If Walt is correct, then these foreign policy institutions, as well as the mainstream media, were pretty irresponsible in the days following the domino-like overrun of Iraqi cities by Sunni-led ISIS (Islamic State of Iraq and Syria) this month. While the very architects and defenders of the Bush Administration’s War in Iraq were scheduled in rapid succession on that first weekend’s round of talk shows, The New York Times actually sent a reporter out to Robert Kagan’s house to talk about his exhausting New Republic treatise promoting – again – America as both the reluctant and righteous superpower that must intervene to keep the world right.

In the NYT article, “Events in Iraq Open Door for Interventionist Revival, Historian Says,” Jason Horowitz takes a sycophantic turn on the shopworn story of the “Kagan clan,” and while Iraq is literally burning, expends precious ink telling us “Mr. Kagan, who often works in a book-lined studio of his cedar home here in the Washington suburbs, exudes a Cocoa-Puffs-pouring, stay-at-home-dad charm.”

If that weren’t cringeworthy enough, there is a color photo of Professor Coco-Puff in his one-percenter studio in the Washington ’burbs, and a line about how he fell in love with his now-Assistant Secretary of State wife Victoria Nuland, “talking about democracy and the role of America in the world.”

But the swift rebuke of Kagan, his family and ilk in the last week indicates that, like the Twisted Sister declaration of war against the shackles of self expression in the 1980’s, “we’re not going to take it anymore,” the sorry predominance of the warmonger in our mainstream discourse – at least on the issue of Iraq – is coming to an end.

“With Iraq in the news again, a whole host of war boosters have re-entered the public conversation, despite their utter lack of credibility,” wrote Slate’s Jamelle Bouie “Neocons deserve one thing: to be ignored.”

The Atlantic’s James Fallows, who has been criticizing the Washington media hive for decades, is usually a soft touch. But the re-emergence of the folks like Paul Wolfowitz, Bill Kristol and Robert Kagan’s little brother Fred Kagan appeared to set his teeth on edge.

“We now live with (and many, many people have died because of) the consequences of their gross misjudgments a dozen years ago,” he wrote last week.

“In the circumstances, they might have the decency to shut the hell up on this particular topic for a while. They helped create the disaster Iraqis and others are now dealing with. They have earned the right not to be listened to.”

There was this Tweet from Mother Jones, reacting, as many across the Twitter universe did, to Paul Wolfowitz making the June 15 Sunday talk show rounds.

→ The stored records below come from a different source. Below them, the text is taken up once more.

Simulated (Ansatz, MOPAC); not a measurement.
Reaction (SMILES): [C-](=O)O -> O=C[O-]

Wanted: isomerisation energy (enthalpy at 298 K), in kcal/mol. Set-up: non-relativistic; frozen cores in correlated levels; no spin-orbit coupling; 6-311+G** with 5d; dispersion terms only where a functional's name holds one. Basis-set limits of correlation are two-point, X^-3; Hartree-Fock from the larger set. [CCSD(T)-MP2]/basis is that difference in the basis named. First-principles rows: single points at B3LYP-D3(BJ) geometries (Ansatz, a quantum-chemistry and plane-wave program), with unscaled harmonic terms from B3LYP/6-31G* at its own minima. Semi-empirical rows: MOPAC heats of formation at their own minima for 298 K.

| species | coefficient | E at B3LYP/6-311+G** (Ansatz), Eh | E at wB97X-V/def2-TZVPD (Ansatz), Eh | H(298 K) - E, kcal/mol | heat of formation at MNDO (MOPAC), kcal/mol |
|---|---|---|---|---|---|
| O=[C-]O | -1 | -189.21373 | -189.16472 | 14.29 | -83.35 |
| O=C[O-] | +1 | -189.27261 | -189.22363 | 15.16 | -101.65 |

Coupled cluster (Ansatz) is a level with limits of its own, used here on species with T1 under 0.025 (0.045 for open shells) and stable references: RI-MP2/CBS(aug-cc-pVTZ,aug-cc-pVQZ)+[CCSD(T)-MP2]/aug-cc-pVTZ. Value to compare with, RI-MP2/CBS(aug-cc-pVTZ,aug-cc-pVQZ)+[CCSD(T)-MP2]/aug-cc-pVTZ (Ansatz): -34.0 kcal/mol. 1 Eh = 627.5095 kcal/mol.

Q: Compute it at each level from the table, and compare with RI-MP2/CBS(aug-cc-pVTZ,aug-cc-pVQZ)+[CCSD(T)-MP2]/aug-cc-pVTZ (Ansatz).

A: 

“Why in the hell are people letting Paul Wolfowitz act like he’s an expert on Iraq?” the magazine demanded, leading to a piece by David Corn, who reminded that Wolfowitz had not only been wrong on how many troops it would take to stabilize the country after tearing it up in 2003, but had early-on dismissed the idea of a sectarian civil war (between Shia and Sunni).

And hadn’t he said the Iraqis would be able to pay for their own reconstruction and “relatively soon”?

Now, the deputy secretary of defense is on TV insisting, as he did with Chuck Todd on MSNBC the other day that he was “no architect” of the war in Iraq. “If I had been the architect, things would have been run very differently. So, that’s not a correct label.” He said the same to CNN’s Chris Cuomo who introduced him as such. It seems he has been denying it for years.

But the real question is, what was he doing on television anyway?” demanded Corn, adding:

Like his neocon comrades—Bill Kristol, Charles Krauthammer, Robert Kagan, and others—Wolfowitz does not deserve to be presented as an expert with important ideas about the ongoing mess. He and the rest of this gang should have had their pundit licenses revoked after the Iraq War.

Matt Berman at The National Journal seems to suggest these neocons are a bit delusional about their cache with the American public. He pointed to a recent op-ed by former vice president Dick Cheney and his daughter Liz Cheney in The Wall Street Journal. The Cheneys, “without a hint of self-awareness,” writes Berman, attempt to blame Obama for the current situation in Iraq, at one point writing, “rarely has a U.S. president been so wrong about so much at the expense of so many.”

You may remember that when Dick Cheney left office in 2009, his approval rating was at 13 percent. At that same time, just 25 percent of Americans approved of how the Bush administration handled the war in Iraq during his presidency. Cheney may not know it, but this isn’t a particularly trusted foreign policy brain trust we’re talking about.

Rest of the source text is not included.